Consider Bayes’ theorem
\(P(y|x_1,x_2,...,x_n)=\dfrac{P(x_1,x_2,...,x_n|y)P(y)}{P(x_1,x_2,...,x_n)}\)
Here, \(y\) is the label, and \(x_1,x_2,...,x_n\) is the evidence. We want to know the probability of each label given evidence.
The denominator, \(P(x_1,x_2,...,x_n)\), is the same for all, so we only need to identify:
\(P(y|x_1,x_2,...,x_n)\propto P(x_1,x_2,...,x_n|y)P(y)\)
We assume each \(x\) is independent. Therefore:
\(P(x_1,x_2,...,x_n|y)=P(x_1|y)P(x_2|y)...P(x_n|y)\)
\(P(y|x_1,x_2,...,x_n)\propto P(x_1|y)P(x_2|y)...P(x_n|y)P(y)\)

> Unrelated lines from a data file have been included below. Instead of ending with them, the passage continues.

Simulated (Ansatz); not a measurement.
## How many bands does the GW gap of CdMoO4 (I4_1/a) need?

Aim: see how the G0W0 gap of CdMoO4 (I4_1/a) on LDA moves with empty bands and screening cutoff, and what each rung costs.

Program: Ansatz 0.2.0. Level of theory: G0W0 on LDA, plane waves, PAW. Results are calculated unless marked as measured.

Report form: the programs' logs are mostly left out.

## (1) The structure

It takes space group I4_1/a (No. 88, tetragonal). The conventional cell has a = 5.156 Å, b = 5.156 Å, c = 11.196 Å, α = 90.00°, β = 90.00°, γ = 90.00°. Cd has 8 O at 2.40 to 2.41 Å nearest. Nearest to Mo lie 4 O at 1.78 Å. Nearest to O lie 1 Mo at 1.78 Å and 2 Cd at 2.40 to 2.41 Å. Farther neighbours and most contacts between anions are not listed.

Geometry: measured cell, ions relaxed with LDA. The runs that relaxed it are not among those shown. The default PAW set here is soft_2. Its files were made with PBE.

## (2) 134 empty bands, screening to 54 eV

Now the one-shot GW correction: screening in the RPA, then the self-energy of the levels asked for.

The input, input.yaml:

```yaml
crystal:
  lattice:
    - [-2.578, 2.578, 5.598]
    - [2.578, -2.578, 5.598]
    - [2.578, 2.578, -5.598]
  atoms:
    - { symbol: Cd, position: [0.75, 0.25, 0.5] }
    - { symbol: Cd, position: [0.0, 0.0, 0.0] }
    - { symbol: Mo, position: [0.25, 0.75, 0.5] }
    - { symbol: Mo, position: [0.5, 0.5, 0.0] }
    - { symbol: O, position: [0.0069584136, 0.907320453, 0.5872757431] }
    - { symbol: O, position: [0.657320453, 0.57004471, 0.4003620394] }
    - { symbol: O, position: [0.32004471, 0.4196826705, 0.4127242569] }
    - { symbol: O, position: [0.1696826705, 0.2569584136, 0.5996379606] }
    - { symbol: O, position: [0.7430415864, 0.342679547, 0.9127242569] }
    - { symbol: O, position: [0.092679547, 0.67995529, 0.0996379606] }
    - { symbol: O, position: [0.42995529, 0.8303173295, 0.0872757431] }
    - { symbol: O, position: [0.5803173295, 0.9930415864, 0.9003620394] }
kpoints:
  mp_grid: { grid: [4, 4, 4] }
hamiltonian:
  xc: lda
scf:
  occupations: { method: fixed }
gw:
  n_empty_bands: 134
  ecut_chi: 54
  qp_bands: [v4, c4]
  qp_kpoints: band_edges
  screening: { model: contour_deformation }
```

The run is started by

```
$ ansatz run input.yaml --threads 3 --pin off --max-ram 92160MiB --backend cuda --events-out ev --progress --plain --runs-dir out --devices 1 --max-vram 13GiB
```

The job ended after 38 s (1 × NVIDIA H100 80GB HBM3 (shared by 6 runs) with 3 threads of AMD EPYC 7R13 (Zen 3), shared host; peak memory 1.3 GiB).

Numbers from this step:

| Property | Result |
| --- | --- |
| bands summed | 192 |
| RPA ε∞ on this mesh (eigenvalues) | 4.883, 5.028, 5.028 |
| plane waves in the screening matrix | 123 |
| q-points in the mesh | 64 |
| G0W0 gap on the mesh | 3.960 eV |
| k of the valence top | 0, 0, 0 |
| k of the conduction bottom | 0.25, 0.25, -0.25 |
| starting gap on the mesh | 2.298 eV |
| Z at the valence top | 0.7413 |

With the Naive Bayes assumption we have:
\(P(y|x_1,x_2,...,x_n)\propto P(x_1|y)P(x_2|y)...P(x_n|y)P(y)\)
We now choose \(y\) which maximises this.
This is easier to calculate, as there is less of a sample restriction.
This is used when evidence is also in classes, as the chance of any individual outcome on a continuous probability is \(0\).
We can easily calculate \(P(y)\), by looking at the frequency across the sample.
Normally, \(P(x_1|y)=\dfrac{n_c}{n_y}\), where:
\(n_c\) is the number of instances where the evidence is \(c\) and the label is \(y\).
\(n_y\) is the number of instances where the label is \(y\).
To reduce the risk of specific probabilities being zero, we can adjust them, so that:
\(P(x_1|y)=\dfrac{n_c+mp}{n_y+m}\), where:
\(p\) is the prior probability. If this is unknown, use \(\dfrac{1}{k}\), where \(k\) is the number of classes.
\(m\) is a parameter called the equivilant sample size.
Naive Bayes can be used to classify text documents. The \(x\) variables can be appearances of each word, and \(y\) can be the document classification.